ML Model Implementation

After working on RL for humanoids and projects with ML, I realized I need to better understand how things are actually working under the hood to be able to understand more complex ML solutions/algorithms and how I can contribute to them. To help better my understanding I will implement solutions to the basic models; linear regression, logistic regression and classification with minimal dependencies.

Sidenote: Recently I have been working on implementing Activation Functions which are applied to a neuron's (within a neural network) output to introduce non-linearity which helps model complex data. The problems are from TensorTonic. It's really fun!

Linear Regression

Linear regression finds the relationship between features (the data we have) and a label (the output we are trying to predict). If we have a scatter plot graph that contains some amount of data, a linear regression model will try to find a weight and bias that reduces loss.

Linear model: y' = mx + b (representation of a model with one feature/column)

• y' is the predicted label
• m is the weight
• b is the bias

There are different measures of loss: Absolute difference (L1), Mean absolute Error (MAE), Squared difference (L2), Mean squared error (MSE), Root mean squared error (RSE)

I also understand when to use a certain loss measure. For example, MSE moves the weight and bias in favour of outliers as squaring the loss makes it larger as opposed to MAE

To find the most optimal weight and bias which graphically changes the line, gradient descent is used. Starting with weight 0 and bias 0 we first calculate loss, then find the amount that moves weight and bias closer to optimal solution, and keep going through the process with weight and bias being updated in every iteration and used as the input for the upcoming iteration.

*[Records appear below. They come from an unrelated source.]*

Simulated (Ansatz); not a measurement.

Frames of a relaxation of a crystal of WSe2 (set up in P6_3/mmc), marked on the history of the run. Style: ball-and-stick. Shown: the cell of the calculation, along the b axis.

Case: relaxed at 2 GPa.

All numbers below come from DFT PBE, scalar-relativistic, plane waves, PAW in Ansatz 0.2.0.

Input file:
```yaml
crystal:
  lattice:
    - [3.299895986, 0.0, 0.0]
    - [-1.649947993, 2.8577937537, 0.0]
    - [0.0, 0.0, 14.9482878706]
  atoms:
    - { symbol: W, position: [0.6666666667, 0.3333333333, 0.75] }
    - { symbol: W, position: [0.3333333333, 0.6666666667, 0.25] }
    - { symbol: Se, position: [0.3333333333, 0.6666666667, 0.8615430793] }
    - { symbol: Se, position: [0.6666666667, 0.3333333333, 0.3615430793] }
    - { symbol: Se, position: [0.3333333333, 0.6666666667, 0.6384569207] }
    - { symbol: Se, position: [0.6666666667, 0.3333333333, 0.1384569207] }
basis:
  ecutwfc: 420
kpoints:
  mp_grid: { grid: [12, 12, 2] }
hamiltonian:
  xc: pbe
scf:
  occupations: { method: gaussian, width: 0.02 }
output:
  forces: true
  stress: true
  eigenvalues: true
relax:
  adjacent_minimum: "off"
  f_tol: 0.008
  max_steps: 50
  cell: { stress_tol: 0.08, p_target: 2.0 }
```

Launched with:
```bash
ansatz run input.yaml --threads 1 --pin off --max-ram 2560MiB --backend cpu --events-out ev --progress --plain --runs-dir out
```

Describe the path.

Hyperparameters control how the model is trained.

• Learning rate - number that you set that updates the magnitude of weight and bias upon every iteration. It's important to choose the right rate so that the model converges appropriately.
• Batch size - # of examples model ingests before making changes to the variables
• Epochs - # of times the model processes the same data

Something I found interesting was the test implementation for industry standard. Testing regular software is like testing a calculator where you ensure that the output is exactly equal to the input. Testing a machine learning model is more like testing a child, you give them a textbook, let them study and then give them an exam to see if they got the concept, knowing they won't get every single question perfectly right. This is exactly why we test for convergence with boundaries.

Understanding these core formulas and implementation with numpy and how the iterations can be manipulated I am excited to dive into more complex problems!